How to prove that a group action is continuous iff actions of each group element are homeomorphisms Let $X$ be a topological space and $G$ a group, equipped with the discrete topology, with an action on $X$, and define $\phi:G\times X\rightarrow X$ by $\phi(g,x) = g\cdot x$. I'm trying to show that $\phi$ is continuous if and only if each map $\ell_g:X\rightarrow X:x\mapsto g\cdot x$ is a homeomorphism of $X$.

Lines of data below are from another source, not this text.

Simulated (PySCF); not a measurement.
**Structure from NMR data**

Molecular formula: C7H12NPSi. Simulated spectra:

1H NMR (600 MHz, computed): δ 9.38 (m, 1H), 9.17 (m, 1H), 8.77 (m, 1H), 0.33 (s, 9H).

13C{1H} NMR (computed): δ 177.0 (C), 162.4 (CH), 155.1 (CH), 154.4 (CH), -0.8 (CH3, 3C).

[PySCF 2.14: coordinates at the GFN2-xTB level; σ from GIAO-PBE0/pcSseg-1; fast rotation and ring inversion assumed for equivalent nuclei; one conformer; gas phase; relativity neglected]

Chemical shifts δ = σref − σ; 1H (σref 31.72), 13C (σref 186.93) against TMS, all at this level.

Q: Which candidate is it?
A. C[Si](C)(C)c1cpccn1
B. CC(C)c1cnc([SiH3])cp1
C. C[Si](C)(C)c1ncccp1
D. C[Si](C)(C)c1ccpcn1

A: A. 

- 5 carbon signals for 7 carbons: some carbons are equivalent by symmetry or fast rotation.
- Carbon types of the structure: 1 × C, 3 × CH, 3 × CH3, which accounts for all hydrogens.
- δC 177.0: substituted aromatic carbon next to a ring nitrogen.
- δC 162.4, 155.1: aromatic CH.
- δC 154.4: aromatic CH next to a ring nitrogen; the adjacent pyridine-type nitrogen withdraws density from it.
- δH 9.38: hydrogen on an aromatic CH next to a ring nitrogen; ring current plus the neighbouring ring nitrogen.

The forward direction is fairly straightforward. The reverse direction (i.e. showing each $\ell_g$ is a homeomorphism) is proving more difficult, and I am starting to wonder if it is even true. We know that each $\ell_g$ is a bijection, and continuity of $\ell_g^{-1}$ follows from continuity of $\ell_g$ for all $g\in G$ by $\ell_g^{-1}$ = $\ell_{g^{-1}}$.  The trouble is that it seems very difficult to extract information about a particular $\ell_g$ from the continuity of $\phi$. In particular, if $U$ is open in $X$, we can write
$$\phi^{-1}(U) = \bigcup_{g\in G}\{g\}\times\ell_g^{-1}(U) = \bigcup_{g\in G}\{g\}\times\ell_{g^{-1}}(U) $$
but I see no clear way to move from this to the fact that $\ell_{g^{-1}}(U)$ is open in $U$, which would complete the proof. Any help getting unstuck (or a counterexample) would be appreciated!
 A: I would be very surprised if each $\ell_g: X \rightarrow X$ being a homeomorphism implies that $\phi: G \times X \rightarrow X$ is continuous.  It seems almost certainly false to me, so I would be curious to see your proof of this.
Anyway, to prove that the continuity of $G \times X \rightarrow X$ implies that each $\ell_g: X \rightarrow X$ is a homeomorphism.  Having fixed $g$, it is clear that the map $\ell_g$ is continuous, since it is a composition of continuous maps
$$X \rightarrow \{g\} \times X \rightarrow G \times X \xrightarrow{\phi} X$$
$$x \mapsto (g,x) \mapsto (g,x) \mapsto g.x.$$
Indeed, the first map is a homeomorphism, the second map is an inclusion of a subspace into a larger space, and the third map you assumed was continuous.
For the same reason, $\ell_{g^{-1}}$ is continuous and it along with $\ell_g$ is a homeomorphism since $\ell_g \circ \ell_{g^{-1}}$ is the identity function on $X$.
A: In order to prove that $\phi$ is continuous, what has to be proved is that $\phi^{-1}(U)$ is open in $G \times X$ for each open subset $U \subset X$.
For each $g \in G$, the subset $\{g\}$ is open in the discrete topology on $G$.
Also, knowing that $\ell_{g^{-1}} : X \to X$ is continuous, it follows that the subset $\ell_{g^{-1}}(U)$ is open in $X$.
The set $\{g\} \times \ell_{g^{-1}}(U)$ is therefore open in the product topology on $G \times X$.
And since the union of open sets is open, it follows that $\bigcup_{g \in G} \{g\} \times \ell_{g^{-1}}(U)$ is open in $G \times X$. This proves that $\phi$ is continuous.